With most products, I know within the first use whether I like it or not. But with this one, it is so multifaceted that it took me a several trials and errors to figure out how the product works and how to use it.
Now that I finally have all that sorted out, I am ready to share the findings of my very long experiment. Keep reading to learn all about this interesting Hourglass foundation, and if it may be right for you!
Hourglass Immaculate Liquid Powder Foundation, the basics
Price & Availability
Let’s just start with the price. This 1 oz. bottle of foundation costs $55.00. Yes, you read that right. The product is pricy.
Hourglass Immaculate Liquid Powder Foundation >> Purchase at Sephora
The Hourglass Foundation makes four major claims. (From Sephora website):
a) Absorb oil– “exceptional oil absorption – absorbing 75 percent of its weight in sebum while retaining the skin’s natural moisture.”
b) “Transforms instantly from liquid to powder creating an all-day finish … eliminate(s) the need for powder, blotting or constant touch-ups.”
c) “never looks dull, flat, … cakey, or mask like”
d) “camouflages imperfections” and provides “unsurpassed coverage”
Those are some serious claims. Basically, Hourglass is positioning this foundation as a miracle product that will control your oil so you can look flawlessly radiant all day with no effort. If this turns out to be true, I’ll be pinching myself to see if it’s a dream.
This is pretty much what every oily-skinned person dreams for in a foundation. Unfortunately, this miracle combo is very difficult to find. Based on my tests, I don’t think the Hourglass Immaculate Foundation makes the cut as the ideal foundation. Let’s talk about why.
How it applies on my skin
The instructions for the hourglass foundation recommend using your fingers or the dedicated Hourglass foundation brush to apply. Using a sponge applicator, such as a Beauty Blender, is not recommended. I assume the reason why sponge application is not recommended is because the moisture from the sponge (assuming you are working with a Beauty Blender or similar,) will cause the foundation to cake up once it starts transforming into a powder.
To test my theory, I applied a swatch on my arm this way and attempted to build coverage. I got about the same result that I did when I just applied it with my fingers. Now, I know what you’re thinking: “That’s good right? I can use a sponge?” Um, well, I didn’t say the result was great, I just said it was the same.

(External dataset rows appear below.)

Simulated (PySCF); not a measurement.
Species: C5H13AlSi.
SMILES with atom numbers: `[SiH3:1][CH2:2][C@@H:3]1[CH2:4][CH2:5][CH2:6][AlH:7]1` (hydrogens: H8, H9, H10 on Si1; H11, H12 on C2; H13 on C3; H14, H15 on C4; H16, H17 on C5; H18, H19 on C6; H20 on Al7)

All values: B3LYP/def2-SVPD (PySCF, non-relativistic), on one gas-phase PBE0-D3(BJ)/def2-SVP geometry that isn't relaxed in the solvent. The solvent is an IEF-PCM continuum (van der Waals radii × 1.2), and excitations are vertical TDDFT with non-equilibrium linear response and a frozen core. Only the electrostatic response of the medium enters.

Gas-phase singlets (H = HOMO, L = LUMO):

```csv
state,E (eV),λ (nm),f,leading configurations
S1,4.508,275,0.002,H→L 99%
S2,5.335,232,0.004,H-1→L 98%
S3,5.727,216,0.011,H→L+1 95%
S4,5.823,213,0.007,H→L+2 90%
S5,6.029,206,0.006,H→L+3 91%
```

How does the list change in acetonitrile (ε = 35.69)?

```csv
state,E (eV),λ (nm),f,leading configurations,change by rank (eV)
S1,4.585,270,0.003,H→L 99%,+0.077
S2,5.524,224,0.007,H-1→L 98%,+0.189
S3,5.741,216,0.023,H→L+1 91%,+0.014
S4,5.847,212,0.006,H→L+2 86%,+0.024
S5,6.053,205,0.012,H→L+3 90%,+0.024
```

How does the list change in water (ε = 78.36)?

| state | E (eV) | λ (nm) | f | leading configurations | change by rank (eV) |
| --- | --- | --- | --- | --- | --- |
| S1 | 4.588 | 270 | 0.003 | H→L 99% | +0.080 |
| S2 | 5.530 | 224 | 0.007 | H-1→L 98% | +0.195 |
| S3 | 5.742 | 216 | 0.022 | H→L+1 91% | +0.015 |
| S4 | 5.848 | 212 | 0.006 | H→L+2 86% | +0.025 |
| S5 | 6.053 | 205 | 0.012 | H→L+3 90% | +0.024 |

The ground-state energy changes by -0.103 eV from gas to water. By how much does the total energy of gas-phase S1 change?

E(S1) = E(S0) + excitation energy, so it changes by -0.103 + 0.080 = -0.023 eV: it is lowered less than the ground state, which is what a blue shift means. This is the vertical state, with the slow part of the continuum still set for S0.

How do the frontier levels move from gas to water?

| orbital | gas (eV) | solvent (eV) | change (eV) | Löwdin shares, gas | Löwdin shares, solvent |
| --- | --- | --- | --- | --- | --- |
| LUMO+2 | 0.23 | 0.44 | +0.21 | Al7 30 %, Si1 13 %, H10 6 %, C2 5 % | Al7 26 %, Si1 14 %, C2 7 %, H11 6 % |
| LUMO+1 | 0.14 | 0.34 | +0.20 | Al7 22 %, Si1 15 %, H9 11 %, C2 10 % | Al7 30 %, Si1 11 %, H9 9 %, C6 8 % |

When I applied the foundation with the recommended method, it was still very difficult to achieve an even, flawless look. On my other arm, I applied a dab to my skin, like I would with any other foundation on my face. I then blended the foundation with my fingers. I ended up with a streak of thicker coverage down the center of my arm no matter how much I tried to blend it. Almost as soon as the Hourglass foundation touches air, it begins turning into powder. Once this happens, it is near impossible to blend.
After the problematic arm trials, I thought I’d better just try it on my face.
Where things went (even more) awry
The foundation looked the same on my face as it did on my arm, and presented the same problems. Because the coverage is very light and uneven, I tried applying a second layer to build up the coverage. That turned out to be a bad idea.
The larger circle on the left shows the foundation collecting in one area, caking up and settling into lines. It brings out the texture of the skin. If you think it unattractive on an arm, it’s even worse on the face. In the circle on the right, you can see the foundation gunking up around my little hairs.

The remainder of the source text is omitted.